Amin, his sister, wife, and four daughters stay in the Jamtoli Camp in southeast Bangladesh. He and roughly 2,000 other refugees are on a list of people Myanmar has agreed to take back.

Officials say no one will be forced to return against their will. However, those on the list say they are terrified.

Not all those whose names are on it have been informed due to concerns of sparking widespread panic in a camp that shelters 52,000 refugees, Bangladeshi camp officials say.

The repatriation deal was struck between Bangladesh and Myanmar on Oct. 30.  

Rohingya families who fled Myanmar due to systematic violence -including rapes, murder, and arson attacks- have been living in overcrowded makeshift camps in Cox’s Bazar district.

Despite their fear, Chinese State Councillor Wang Yi said China was “happy to see” the two countries reaching the agreement to start the repatriation of the Rohingya refugees.

However, United Nations special rapporteur on human rights in Myanmar, Yanghee Lee, urged Bangladesh to drop the agreement, warning the Rohingya would face a “high risk of persecution.”

"I urge the governments of Bangladesh and Myanmar to halt these rushed plans for repatriation,” Lee said. “They are in deep fear of their names being on the list to be repatriated, causing distress and anguish."

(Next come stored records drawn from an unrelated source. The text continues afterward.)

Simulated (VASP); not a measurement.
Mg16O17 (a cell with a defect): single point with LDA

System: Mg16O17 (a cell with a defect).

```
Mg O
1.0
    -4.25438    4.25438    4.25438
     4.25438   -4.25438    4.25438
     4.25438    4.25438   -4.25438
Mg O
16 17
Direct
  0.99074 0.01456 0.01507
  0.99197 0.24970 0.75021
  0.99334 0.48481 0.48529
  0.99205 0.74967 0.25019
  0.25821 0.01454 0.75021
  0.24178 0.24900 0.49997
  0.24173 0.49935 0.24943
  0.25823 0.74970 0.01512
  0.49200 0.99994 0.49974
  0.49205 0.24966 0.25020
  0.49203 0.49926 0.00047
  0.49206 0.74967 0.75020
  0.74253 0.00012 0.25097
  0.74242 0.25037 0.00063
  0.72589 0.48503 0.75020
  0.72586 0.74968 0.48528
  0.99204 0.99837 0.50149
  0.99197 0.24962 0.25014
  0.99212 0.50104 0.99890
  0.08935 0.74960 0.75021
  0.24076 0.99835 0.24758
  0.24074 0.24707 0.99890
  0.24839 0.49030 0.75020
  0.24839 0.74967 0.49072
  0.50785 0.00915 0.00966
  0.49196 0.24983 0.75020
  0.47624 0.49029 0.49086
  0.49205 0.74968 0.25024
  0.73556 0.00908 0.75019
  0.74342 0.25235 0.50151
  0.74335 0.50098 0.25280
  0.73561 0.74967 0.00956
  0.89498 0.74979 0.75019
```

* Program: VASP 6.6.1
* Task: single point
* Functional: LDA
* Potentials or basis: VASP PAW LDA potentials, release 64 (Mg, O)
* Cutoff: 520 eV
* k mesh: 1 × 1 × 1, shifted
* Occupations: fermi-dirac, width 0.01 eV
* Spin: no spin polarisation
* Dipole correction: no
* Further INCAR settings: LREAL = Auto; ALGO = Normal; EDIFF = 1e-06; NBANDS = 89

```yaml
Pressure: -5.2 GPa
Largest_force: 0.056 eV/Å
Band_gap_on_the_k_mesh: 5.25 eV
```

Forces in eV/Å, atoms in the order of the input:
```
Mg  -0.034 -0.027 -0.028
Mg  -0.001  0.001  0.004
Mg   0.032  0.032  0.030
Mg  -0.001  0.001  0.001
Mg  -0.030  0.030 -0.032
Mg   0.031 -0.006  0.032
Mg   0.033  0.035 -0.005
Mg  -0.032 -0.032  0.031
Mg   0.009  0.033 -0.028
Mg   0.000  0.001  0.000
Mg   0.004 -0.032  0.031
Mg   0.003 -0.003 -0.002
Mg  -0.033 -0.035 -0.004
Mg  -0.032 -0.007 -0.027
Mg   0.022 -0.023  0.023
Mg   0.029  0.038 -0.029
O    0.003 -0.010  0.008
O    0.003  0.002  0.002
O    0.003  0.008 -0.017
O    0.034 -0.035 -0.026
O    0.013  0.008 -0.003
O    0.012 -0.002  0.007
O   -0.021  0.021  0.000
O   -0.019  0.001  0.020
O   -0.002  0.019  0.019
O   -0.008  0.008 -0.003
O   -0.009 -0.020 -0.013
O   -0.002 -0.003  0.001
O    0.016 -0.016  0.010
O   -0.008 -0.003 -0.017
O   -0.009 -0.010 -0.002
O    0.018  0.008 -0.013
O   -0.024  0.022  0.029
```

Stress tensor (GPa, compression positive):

The Rohingya are an ethnic minority from Myanmar, a predominantly Buddhist country. Rohingya Muslims represent the largest percentage of Muslims in the country.

Myanmar’s government refuses to provide citizenship to Rohingyas, whom they view as illegal immigrants from Bangladesh. In 2014, the ethnic group was even excluded from a census.

More than 700,000 have fled violence and persecution in the northern Rakhine province of Myanmar since August 2017 when the Myanmar military cracked down after Rohingya ARSA (Arakan Rohingya Salvation Army) militants attacked more than 30 security posts.

Amnesty International says among the atrocities, Myanmar military raped and abused Rohingya women and girls.

Nur Kaida, 25, a mother of an infant girl living in a refugee camp in Bangladesh, said it “would be better to die in the camps rather than go back and get killed or raped.”

Earlier this year U.N. investigators issued a report accusing Myanmar’s military of acting with “genocidal intent” and calling for the country’s commander-in-chief, Min Aung Hlaing, and five generals to be prosecuted under international law.

The U.N. says the situation is the "world's fastest-growing refugee crisis" and describes the military offensive in Rakhine, which provoked the 2017 exodus, as a "textbook example of ethnic cleansing."